Frankie: Well, here's my motto now. "Don't try."
Mike: I thought that was always your motto.
Frankie: I did, too. Turns out this whole time I thought I wasn't trying, I was actually trying a teeny bit. The key is to not try at all.

Quote from Mike in The Sink Hole

Mike: Well, we've still got a sink. It's just down there. The faucet lines and the lines to the dishwasher are busted.
Frankie: Ugh, not the dishwasher. I loved the dishwasher.
Mike: [sighs] It's a huge job, Frankie. I'm scared to start pulling threads here. I start taking that counter apart, and next thing you know, the garage door won't open.

Quote from Axl in The Optimist

Sue: And who took my almonds? That is my brain food. [gasps] Axl, do not touch my brain food, or I will end you!
Hutch: Dude, what happened to your sister? She used to be so nice.
Axl: It's the whole house. Happened ever since I went to college. Clearly, I was the one keeping everyone happy.
Sue: I am serious, Axl. You stay away from my study food.
Axl: Relax. It's not like you're gonna get into college anyway. You'll probably end up getting a job at the quarry. Dad will stick you down some deep mine shaft, and you'll never come out. But don't worry. You won't be alone. You'll probably meet a mole man and have half-man-half-mole kids.
Sue: You are an odious and repugnant individual!

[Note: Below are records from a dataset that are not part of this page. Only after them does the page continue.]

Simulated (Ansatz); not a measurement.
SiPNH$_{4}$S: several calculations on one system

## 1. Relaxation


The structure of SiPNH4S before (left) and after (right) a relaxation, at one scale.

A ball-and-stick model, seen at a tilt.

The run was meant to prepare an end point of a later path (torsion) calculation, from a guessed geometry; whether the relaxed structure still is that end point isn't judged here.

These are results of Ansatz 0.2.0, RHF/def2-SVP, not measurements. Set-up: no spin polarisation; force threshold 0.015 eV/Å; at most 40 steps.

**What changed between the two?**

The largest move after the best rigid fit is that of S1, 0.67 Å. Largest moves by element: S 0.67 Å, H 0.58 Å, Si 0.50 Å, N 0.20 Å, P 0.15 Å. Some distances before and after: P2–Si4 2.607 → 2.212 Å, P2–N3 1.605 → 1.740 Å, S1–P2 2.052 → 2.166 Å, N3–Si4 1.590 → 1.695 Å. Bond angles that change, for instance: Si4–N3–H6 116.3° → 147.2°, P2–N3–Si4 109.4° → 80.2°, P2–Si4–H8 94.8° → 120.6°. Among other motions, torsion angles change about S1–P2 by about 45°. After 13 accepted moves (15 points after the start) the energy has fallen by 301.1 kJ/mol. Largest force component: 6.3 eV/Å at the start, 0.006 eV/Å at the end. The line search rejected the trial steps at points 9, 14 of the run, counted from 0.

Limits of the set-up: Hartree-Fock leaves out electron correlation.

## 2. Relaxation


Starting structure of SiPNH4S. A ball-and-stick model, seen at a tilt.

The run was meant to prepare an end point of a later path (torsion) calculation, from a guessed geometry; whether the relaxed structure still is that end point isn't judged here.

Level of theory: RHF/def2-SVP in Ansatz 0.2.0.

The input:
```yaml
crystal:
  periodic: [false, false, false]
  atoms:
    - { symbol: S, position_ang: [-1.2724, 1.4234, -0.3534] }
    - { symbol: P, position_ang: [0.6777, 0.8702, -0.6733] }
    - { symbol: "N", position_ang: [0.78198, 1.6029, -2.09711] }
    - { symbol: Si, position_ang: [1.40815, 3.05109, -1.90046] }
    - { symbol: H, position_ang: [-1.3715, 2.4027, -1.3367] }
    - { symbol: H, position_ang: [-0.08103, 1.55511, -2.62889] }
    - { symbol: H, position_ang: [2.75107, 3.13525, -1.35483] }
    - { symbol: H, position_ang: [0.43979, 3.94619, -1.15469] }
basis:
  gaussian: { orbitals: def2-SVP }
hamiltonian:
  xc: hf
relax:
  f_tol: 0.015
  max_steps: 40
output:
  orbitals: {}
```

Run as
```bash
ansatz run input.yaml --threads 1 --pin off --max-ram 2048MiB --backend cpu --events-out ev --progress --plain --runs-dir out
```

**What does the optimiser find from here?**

Quote from Sue in Back to School

Sue: Mom, look. I printed out the front page of the school website. Look at it.
Frankie: "Overheated student ruins pep rally"? Oh, honey.
Sue: I know. I'm in the paper. Heh, I'm "overheated student." Everybody's gonna know me.

Quote from Frankie in Thanksgiving V

Sue: That wasn't all! You guys didn't see the whole thing. Mom kept throwing me things, and she kept saying, "Put it in the cart! Put it in the cart! Put it in the cart!" And everyone went nuts and started grabbing things. I had to fling myself on the cart to stop them. So, I hope you enjoy your iTouch, Brick.
Frankie: Fine. You guys judge me with your judge-y little eyes. Go ahead. Everybody wants great Christmas presents for low, low prices, but nobody wants to know how it gets done. Nobody wants to get their hands dirty. Well, I did it. I did what I had to do. That's what it takes to pull off Christmas with no money. And it's not pretty.
Axl: I had to drop three classes.

Quote from Axl in Bad Choices

Axl: What? Sick at school and then a party that night? Who could be this awesome? Funny you should "Ax".
Darrin: You are my God.
Sean: Nicely done. But wait, what are you gonna do about tomorrow? We only took the written part of the test today. Tomorrow's the oral exam.
Axl: What? Uh... Okay, okay, let's see. Well, looks like I'm gonna have to be sick again. I'm just gonna have to do the "sick, not sick, sick."
Darrin: But we have a game tomorrow.
Axl: Let me finish. I mean the "sick, not sick, sick... Not sick."
Darrin: [points at Axl] God.
Axl: Yes.

Quote from Sue in Film, Friends and Fruit Pies

Mike: Hang on a sec. Where's all this money coming from?
Sue: Well, I've been using my Spudsy's money, and I popped all the quarters out of my 50 states collector's book, and I've been donating plasma. I'm not exactly sure what plasma is, and I don't know if you need it, but, from the way I've been feeling, I'm guessing you do.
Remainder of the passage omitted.